Moroccan Cinema has remarkably distinguished itself during this century in terms of the quantity and quality of film production. This distinction owes its success to the country’s policy supporting national film production through dedicating a financial fund headed by an independent committee made up of intellectuals and film industry professionals. This policy yielded the production of more than a hundred short films, and about twenty-five feature films each year for the last few years.
While production of fiction films had the backing and contribution of the state, documentary film production hasn’t been given much attention nor has it benefited from equal funding. All this under the pretext that audiences are not responsive to these types of films.
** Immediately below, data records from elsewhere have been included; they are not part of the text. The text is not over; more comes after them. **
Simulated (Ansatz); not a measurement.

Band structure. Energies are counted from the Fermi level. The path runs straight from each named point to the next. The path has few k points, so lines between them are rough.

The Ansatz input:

As a reaction to this imbalance, which exposes a backward mentality of the officials responsible for the national film production sector, a group of “film die-hards” led by filmmaker Hakim Belabbes, also a professor of cinema at Colombia College and The School of The Art Institute in Chicago, decided to engage in the experience of independently producing a range of documentary films by young Moroccan Sahrawi filmmakers.
The birth of an idea
The idea of a “Film Lab” required a strong will in preparing the moral and material conditions which in turn would enable a group of young filmmakers to get into the creative act, for one year, with the assistance of a “wild bunch” of Moroccan and international experts. The southern Moroccan city of Laayoune was the chosen place. The project was launched in 2015, in the form of master classes and workshops about the documentary filmmaking process, during which Belabbes proved that real modern cinematic writing broke all genre barriers; those that previously differentiated between the types of films, that the storytelling process is always the basis, and that what makes the uniqueness of each film was the personal input and creativity in the way of telling the story.
Belabbes focused on the theory of the Italian author and scriptwriter Cesare Zavattini, who wrote “The Bicycle Thief”, directed by Vittorio De Sica, the founder of the school of Italian Neorealism, which believes that: “it’s not important to invent a story that looks like reality. But the most important thing is to tell reality as a story”.
Idea development workshops started and lasted for three months with a perspective of keen observation of the everyday and the quotidian in people’s lives and the spaces they occupy all from a filmmaker’s perspective; to find that angle of perception allowing each one to choose the path of her/his “visual writing style” in order to get straight to the essence of the idea and avoid the typical outdated and customary approach used in most simplistic and one dimensional films and television shows. The result was the adoption of a extremely intuitive process of creative cinema which consists of making one’s personal point of view the essence of her/his process and peels off the cloak of an all illusive neutrality as if cinema were a thesis or an argument.
Writing workshops
The workshops continued on a virtual basis for three months. Moroccan filmmaker Hakim Belabbes, American film professor and producer Don Smith, cinema and aesthetics professor Hammadi Gueroum, Tunisian cinematographer Amine Messadi, sound engineer Samir Mellouk and Swedish post-production supervisor/colorist/VFX-artist Peter Cohen all mentored these sessions. The selected theme was “The Sahara”, as a space of observation, contemplation and reflection.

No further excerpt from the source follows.